Truth or consequences
Like most newborns, the Access to Information Act had no teeth when it became law in 1983.
One section created a $1,000 fine for obstructing any investigation by the information commissioner (which has never been levied). Otherwise, public servants who violated the law faced no sanctions or penalties. It was like a Highway Act that imposes speed limits, but without fines, jail time or any other consequence. It just invites trouble.
Trouble soon arrived. The tainted-blood scandal of the 1980s led to the Krever Inquiry. The beating death of a Somali teenager by soldiers in 1993 led to the Somalia Inquiry. Both probes found that public officials destroyed, altered, tampered with, lost and withheld key documents. FOI expert Ken Rubin highlighted other violations in unrelated cases in the ‘80s and ‘90s. John Grace, then information commissioner, proposed in his 1996-97 annual report that the Act should include a prison term of up to five years for obstructing the right of access.

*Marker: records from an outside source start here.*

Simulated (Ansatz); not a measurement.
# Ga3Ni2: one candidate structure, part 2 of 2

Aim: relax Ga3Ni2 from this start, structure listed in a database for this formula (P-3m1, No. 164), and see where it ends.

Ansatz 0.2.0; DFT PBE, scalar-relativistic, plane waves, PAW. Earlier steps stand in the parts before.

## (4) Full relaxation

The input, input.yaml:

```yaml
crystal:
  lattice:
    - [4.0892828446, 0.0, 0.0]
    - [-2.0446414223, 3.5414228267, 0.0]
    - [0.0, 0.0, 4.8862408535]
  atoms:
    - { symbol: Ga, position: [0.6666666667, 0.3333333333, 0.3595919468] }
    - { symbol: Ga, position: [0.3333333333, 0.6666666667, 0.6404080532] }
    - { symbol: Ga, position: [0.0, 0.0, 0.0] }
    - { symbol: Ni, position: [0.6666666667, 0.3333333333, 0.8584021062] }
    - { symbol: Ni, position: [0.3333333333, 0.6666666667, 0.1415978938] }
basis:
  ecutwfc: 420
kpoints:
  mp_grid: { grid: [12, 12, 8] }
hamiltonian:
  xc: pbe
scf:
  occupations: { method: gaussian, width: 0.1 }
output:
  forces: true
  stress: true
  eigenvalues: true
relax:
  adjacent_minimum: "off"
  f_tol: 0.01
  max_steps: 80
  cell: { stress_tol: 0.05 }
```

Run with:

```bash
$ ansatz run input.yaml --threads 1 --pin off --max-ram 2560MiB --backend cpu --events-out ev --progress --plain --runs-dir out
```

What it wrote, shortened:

A Liberal backbencher decided to do something about it. In 1997, MP Colleen Beaumier from Brampton West-Mississauga tabled a private member’s bill. C-208 would impose jail terms up to two years and fines up to $10,000 on anyone deliberately obstructing access. “We must send a strong message that these acts of destruction will not go unpunished,” Beaumier told the House of Commons. She later told me she got minimal support from then-prime minister Jean Chretien, but that Reform party leader Preston Manning backed the measure. Her amendments became law in 1999.
The big stick, though, did not make the obstruction problem disappear. In 2008, the National Gallery alerted the RCMP to an incident in which sensitive government emails about an employee were deliberately deleted. An official was fired, and Information Commissioner Suzanne Legault conducted her own probe, advising the justice minister about the likely commission of a crime under the Beaumier amendments. After two years, the RCMP dropped its investigation and laid no charges, without explanation.
In 2009, an aide to Public Works minister Christian Paradis inappropriately blocked the release of a document I had asked for under the Access to Information Act. Legault’s 2011 report on the incident called it a clear case of political interference. She alerted the justice minister, who called in the RCMP. The Mounties dropped their preliminary investigation later in 2011 with no charges and no explanation.
Legault’s investigators found other evidence of interference by Paradis’ staff in other access requests, but nothing more was referred to the RCMP. To date, no one has ever been charged under the Beaumier amendments. Its deterrent effect is doubtful in light of these seemingly open-and-shut cases of obstruction. Establishing criminal intent apparently sets too high a bar for prosecution.
In 2019, amendments to the Act purported to add some teeth. The information commissioner was given order-making power, though in watered-down form. Her orders lack the legal gravitas of a Federal Court order, for example, so ignoring them doesn’t attract contempt-of-court charges. She has used this new power sparingly so far. It’s too early to judge the impact.
Treasury Board is currently conducting a legislatively mandated review of the Access to Information Act and its administration. Users of the Act complain about a “culture of delay” that stalls the release of documents (for 80 years in one extreme case). “Participants felt this culture of delay has become normalized due to a lack of enforcement or consequences for missing deadlines,” a report on consultations says. Some groups want administrative fines levied on institutions that flout the time limits set by the Act.
The Treasury Board review is essentially an inside job, so there’s little likelihood the public servants running it will propose ways to penalize themselves. Instead, we need public spirited parliamentarians like Beaumier to step up again and give the Act some real teeth.
Feb. 13, 2022
Note: A version of this blog also appears in the May 3, 2022, edition of the Ottawa Citizen.